The Screen Media Reader

The Screen Media Reader edited by Stephen Monteiro (Goodreads)

-pg. 1 Screens are in our hand or close by for all manner of everyday activity, shaping and reshaping what we do and how we do it. Over the course of a day we may have more face-to-face encounters with screens than with people. The screen is, paradoxically, our place of work and our source of leisure. It is where we go to connect to the world or to escape from it, where we go to get things done but may wind up feeling we have accomplished nothing. Whether we think of contemporary culture as rooted in images, information, data or networks, the screen lies in our path to all of them. Contemporary culture is screen culture, and it had become nearly impossible to separate our relationship with the screen from our sense of what it is to be alive.

pp. 177-179 […][T]here is more than a passing relationship between the medium of the computer and the desire to create complex fantasies within its screens. I would even posit that what is described as hypermedia is about the joy that comes from virtual travel, a phenomenon that has its roots in literature, art, and the relationship humans have always had with technology. […]

What does it mean to suggest that players inhabit the screen? Is the bridge among fantasy, screen, and reality such a flimsy one? […]

Immersion is a trop for the experiences of virtual space. Those experiences are framed by interfaces, which means that highly mediated and organised *metaphors* for seeing facilitate and encourage users to feel as if they are inside images, Ultimately, these virtual environments can only be visualised through representations, and the experiences can only be validated if the participants have the will to do so. In other words, virtual spaces have no ontological foundation, and claims that suggest participants are capable of entering into virtual spaces are more than likely claims about the strength of interfaces than they are about human experience.
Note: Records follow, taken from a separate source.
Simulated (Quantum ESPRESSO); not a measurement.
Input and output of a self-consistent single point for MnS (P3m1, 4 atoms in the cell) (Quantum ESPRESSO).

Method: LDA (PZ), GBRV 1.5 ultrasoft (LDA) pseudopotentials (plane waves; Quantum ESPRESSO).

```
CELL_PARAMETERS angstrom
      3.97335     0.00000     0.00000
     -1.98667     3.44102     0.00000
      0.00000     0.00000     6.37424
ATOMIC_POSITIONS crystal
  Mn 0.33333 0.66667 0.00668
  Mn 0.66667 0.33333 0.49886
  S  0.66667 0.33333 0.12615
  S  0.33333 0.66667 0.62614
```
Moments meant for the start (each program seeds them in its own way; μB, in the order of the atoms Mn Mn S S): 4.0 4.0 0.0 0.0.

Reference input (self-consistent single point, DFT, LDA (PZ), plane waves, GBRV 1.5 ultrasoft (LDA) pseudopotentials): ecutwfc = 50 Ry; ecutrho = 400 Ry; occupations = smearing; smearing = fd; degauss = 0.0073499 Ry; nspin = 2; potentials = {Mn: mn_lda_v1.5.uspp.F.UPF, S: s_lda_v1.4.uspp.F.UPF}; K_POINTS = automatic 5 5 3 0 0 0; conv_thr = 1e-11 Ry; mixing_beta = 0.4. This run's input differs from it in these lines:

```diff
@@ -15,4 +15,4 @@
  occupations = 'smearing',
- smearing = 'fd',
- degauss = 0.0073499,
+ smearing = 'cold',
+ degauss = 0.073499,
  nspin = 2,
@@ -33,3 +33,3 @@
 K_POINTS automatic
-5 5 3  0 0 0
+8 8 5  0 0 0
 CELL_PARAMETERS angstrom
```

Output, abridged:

[…] The confusion here is how to distinguish among the use of the tools, experience, and interpretation.

-pg 308-309 The [television] screen appears not only as a surface upon which images are projected but also as the translucent barrier to an anterior space – a space of representation (the illusion of three dimensions) that is mapped onto the physical space of the cathode ray tube. […]The appearance of a world in depth behind the television screen is, therefore, not simply and effect of the optical illusion of three dimensions that characterises the pictures shown on television. Instead, the pictorial illusion is made continuous with the reflected image of the viewer and his or her setting (walls, sofa, coffee tables), as though both take turns to occupy the same delimited space […] When the television is turned off, and the board cast image disappeared, the space it occupied is filled by the reflection, This gives the inhabitable “inside” of the television, the world in depth on the other side of the glass, a semblance of permanence.